Australia sets course for nuclear-powered attack submarines

by | 15th May 2023 | Warship Technology - News, Naval & Patrol

Home News Australia sets course for nuclear-powered attack submarines
Australia sets course for nuclear-powered attack submarines

The governments of Australia, the UK and US have set out a staged plan to deliver to the Royal Australian Navy a new fleet of conventionally armed, nuclear-powered submarines (SSNs) under the framework of the tripartite AUKUS alliance.

Announced on 13 March 2023, the so-called Optimised Pathway outlines a phased approach to the acquisition and sustainment of a nuclear submarine capability in what will be Australia’s single biggest investment in its defence capability.

This follows the Commonwealth’s decision in September 2021 to cancel the procurement of 12 conventionally powered Attack-class submarines in favour of acquiring a minimum of eight more capable nuclear-powered boats to be delivered in partnership with the UK and US governments.

Under the Optimised Pathway, Australia will initially purchase three Virginia-class SSNs from the US government, with an option to buy up to two more. This will be followed by the acquisition of a new SSN-AUKUS submarine that leverages the UK’s next-generation SSN(R) design together with a number of advanced US propulsion and combat system technologies.

SSN-AUKUS will thus be the future attack submarine for the Royal Australian Navy and UK Royal Navy, with production lines being established in both countries.

Importantly, the Optimised Pathway includes milestones for Australia to establish the capabilities to safely operate and steward SSNs. The UK and US governments will share their long experience in the construction, operation, maintenance and disposal of nuclear-powered submarines to assist the Commonwealth in achieving those milestones.
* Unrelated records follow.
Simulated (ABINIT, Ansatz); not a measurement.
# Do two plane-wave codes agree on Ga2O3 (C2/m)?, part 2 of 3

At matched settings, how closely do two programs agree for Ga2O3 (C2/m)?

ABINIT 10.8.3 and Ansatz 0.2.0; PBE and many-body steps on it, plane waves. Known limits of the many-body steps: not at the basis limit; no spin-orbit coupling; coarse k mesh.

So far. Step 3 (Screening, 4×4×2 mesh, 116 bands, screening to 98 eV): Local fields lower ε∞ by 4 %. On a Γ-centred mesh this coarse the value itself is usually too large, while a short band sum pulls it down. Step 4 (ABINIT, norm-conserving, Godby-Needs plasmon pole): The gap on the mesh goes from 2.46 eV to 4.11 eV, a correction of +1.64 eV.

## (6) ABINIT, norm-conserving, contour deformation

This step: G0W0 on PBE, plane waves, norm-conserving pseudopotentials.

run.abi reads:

For Australia, the acquisition of SSN capabilities represents a complex, multi-decade undertaking unprecedented in its scope and ambition: the Canberra government expects the full cost of the programme, including construction and maintenance and service, to range from between A$268 billion (US$178 billion) and A$368 billion through to 2055.

In parallel with the Optimised Pathway plan, the Australian government has reaffirmed its commitment to the Collins-class Life of Type Extension (LOTE) programme. The LOTE is intended to ensure that the Royal Australian Navy’s existing Collins-class diesel-electric submarines remain operationally capable and available into the 2040s, supporting the transition to new nuclear-powered boats.